While theatrical distribution was being sought for the film, actor Milos Milos murdered Barbara Thomason Rooney (also known as actress Carolyn Mitchell, then wife of Mickey Rooney) and then killed himself following Rooney's discovery of their affair. Twelve days before the San Francisco International Film Festival premiere, actress Ann Atmar committed suicide. Two years following the premiere, Marina Habe, daughter of actress Eloise Hardt, was abducted and brutally murdered. The case remains unsolved. Domestic theatrical distribution for the film was never obtained, the film elements were stored away, and the film fell into total obscurity in the US.

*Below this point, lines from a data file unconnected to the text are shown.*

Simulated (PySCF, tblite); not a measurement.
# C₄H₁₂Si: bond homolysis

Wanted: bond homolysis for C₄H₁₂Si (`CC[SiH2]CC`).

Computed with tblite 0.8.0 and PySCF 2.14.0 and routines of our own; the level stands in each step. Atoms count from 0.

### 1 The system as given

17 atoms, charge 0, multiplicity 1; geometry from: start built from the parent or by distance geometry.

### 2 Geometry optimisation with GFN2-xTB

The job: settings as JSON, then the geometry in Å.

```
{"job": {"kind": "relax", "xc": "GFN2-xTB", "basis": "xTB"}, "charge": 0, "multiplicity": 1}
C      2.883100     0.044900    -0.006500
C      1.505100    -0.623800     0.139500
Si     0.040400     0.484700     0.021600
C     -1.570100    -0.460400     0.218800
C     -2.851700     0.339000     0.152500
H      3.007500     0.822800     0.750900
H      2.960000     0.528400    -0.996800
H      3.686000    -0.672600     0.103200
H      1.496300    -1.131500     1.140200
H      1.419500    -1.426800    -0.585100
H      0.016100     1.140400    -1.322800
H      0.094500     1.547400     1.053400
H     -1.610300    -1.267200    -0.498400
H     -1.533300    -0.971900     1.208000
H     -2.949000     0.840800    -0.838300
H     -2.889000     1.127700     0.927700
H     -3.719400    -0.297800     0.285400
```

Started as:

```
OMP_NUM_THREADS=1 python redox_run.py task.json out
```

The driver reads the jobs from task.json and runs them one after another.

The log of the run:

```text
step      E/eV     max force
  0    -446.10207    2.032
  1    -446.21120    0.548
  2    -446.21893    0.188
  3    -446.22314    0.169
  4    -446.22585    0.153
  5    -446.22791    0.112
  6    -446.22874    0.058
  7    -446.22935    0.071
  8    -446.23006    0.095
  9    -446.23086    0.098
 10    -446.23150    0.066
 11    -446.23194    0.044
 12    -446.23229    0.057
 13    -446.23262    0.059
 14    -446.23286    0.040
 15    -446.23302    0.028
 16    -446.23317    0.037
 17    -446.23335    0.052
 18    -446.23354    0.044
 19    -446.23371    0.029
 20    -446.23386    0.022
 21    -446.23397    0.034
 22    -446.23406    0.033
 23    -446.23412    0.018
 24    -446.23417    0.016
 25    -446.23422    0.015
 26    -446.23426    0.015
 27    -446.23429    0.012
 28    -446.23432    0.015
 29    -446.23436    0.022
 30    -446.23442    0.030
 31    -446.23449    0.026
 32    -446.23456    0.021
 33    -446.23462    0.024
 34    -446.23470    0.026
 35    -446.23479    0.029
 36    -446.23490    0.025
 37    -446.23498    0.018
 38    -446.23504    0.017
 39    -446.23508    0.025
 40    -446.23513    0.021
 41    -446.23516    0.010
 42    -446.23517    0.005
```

In 1993, it was discovered that film processing and storage facility CFI had mistakenly destroyed the negative and all prints at some time during the previous 27 years. Three years later, a single print was discovered in the permanent collection of the Cinémathèque Française in Paris, a remnant of the French theatrical release 30 years earlier. From that sole surviving print, the film had been digitally restored with remastered sound.
According to Anthony M. Taylor on one of the DVD commentary tracks, the screenplay was written in English and translated to Esperanto. When the sole surviving French print of the film was remastered for release, English language subtitles were created based on the original English language screenplay, not from a translation of the spoken Esperanto dialogue back into English. This results in as strange situation for a foreign language film: discrepancies between the English language subtitles and the spoken dialogue are actually due to mistranslations from English to Esperanto, not vice versa, or else reflect late changes which were not back-ported to the original English language screenplay.
William Shatner grew up in Montreal, Canada, and probably because of this he keeps pronouncing certain Esperanto words as if they were like French. Listen for him saying "sen" (without) pronounced as if it were French "sans", or "sento" (feel) as if it were French "sentir" (to feel). For the record, Esperanto has no nasal vowel-sounds like French does.
William Shatner shot this shortly before he began working on Star Trek (1966).